Sailing into Amazonas

Ethan Frey
Regen Network
Published in
6 min readSep 27, 2019

The second upgrade of Regen’s public testnet, codenamed “Amazonas” happened Thursday, Sep 26 around 13:00 UTC. It went flawlessly and within two and a half minutes, the testnet was producing blocks again with the new binary. A big thanks to all the validators who prepared for this and were online for the switch (and those who were offline, watching cosmsod do the work for them). A great upgrade experience all around, and for those interested in the details, we dig into them in the article below.

Photo by Alev Takil on Unsplash

Preparation

This “Amazonas” upgrade builds on the previous “El Choco” upgrade, especially lessons learned there from some of the difficulties. We fixed a number of items, made the module more robust, and provided a better automation method, which we detailed in the Amazonas upgrade guide. One of the biggest failure modes in “El Choco” was people who upgraded one block early, and to prevent that, the Amazonas binary would refuse to run if launched too early.
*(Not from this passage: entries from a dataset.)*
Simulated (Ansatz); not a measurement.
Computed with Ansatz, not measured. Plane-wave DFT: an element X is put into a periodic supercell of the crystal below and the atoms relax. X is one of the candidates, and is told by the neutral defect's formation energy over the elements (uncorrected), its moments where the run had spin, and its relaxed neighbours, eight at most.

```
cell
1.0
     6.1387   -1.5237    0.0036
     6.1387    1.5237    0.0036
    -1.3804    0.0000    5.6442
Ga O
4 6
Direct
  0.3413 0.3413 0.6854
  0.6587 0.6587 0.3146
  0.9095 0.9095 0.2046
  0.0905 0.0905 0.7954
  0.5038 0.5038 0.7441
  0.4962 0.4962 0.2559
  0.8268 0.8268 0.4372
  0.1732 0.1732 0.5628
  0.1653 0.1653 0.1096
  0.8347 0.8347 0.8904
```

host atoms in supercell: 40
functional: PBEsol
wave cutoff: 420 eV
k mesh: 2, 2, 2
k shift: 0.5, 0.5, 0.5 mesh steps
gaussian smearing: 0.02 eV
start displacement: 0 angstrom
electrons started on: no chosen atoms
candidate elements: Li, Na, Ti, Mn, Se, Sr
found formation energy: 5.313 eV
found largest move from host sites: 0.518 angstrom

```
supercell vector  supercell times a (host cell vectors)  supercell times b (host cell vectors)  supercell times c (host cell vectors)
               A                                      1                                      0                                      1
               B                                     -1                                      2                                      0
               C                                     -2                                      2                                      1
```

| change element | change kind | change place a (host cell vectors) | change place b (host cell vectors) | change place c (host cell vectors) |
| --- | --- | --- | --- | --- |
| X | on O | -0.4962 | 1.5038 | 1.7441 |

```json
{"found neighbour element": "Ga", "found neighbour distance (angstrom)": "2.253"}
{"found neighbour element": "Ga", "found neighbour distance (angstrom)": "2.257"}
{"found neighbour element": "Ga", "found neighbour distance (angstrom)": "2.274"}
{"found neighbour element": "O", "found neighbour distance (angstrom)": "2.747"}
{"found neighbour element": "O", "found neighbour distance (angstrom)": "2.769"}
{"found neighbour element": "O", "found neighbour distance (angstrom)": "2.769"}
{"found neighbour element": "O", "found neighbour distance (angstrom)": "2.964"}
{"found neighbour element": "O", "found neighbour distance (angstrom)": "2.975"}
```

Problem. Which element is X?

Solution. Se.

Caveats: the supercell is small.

We created a watcher daemon called cosmosd that can manage multiple versions of the xrnd (or gaiad, etc) binary and switch it out automatically when the upgrade time comes. We published a pre-built v0.5.0 xrnd image on github, as well as cosmosd, and many validators downloaded them ahead of time (with many more building from source). A number also set up cosmosd with both v0.4.1 and v0.5.0 binaries before hand, letting it run in v0.4.1 mode days before the actual upgrade.

And the day before, Regen Network CTO Aaron Craelius was busy checking which validators were active, and pledged to be online at the upgrade time, as there was worry about low turnout, which would freeze the network. A few redelegations to some of the committed validators also made it likely to be robust for low turnout (and issue much more common in testnets, than in a real mainnet).

The days before were spent getting everything in order to avoid any last minute issues. And it seemed like the learnings worked out.

Execution

We set the upgrade height in the proposal to 1722050, which is the last block valid with the El Choco binary. This was calculated to be close to 13:00UTC on Thursday, Sep. 26, 2019. A few hours earlier, we started checking block heights and giving updates on the DVD channel, so people could be ready an hour earlier or later.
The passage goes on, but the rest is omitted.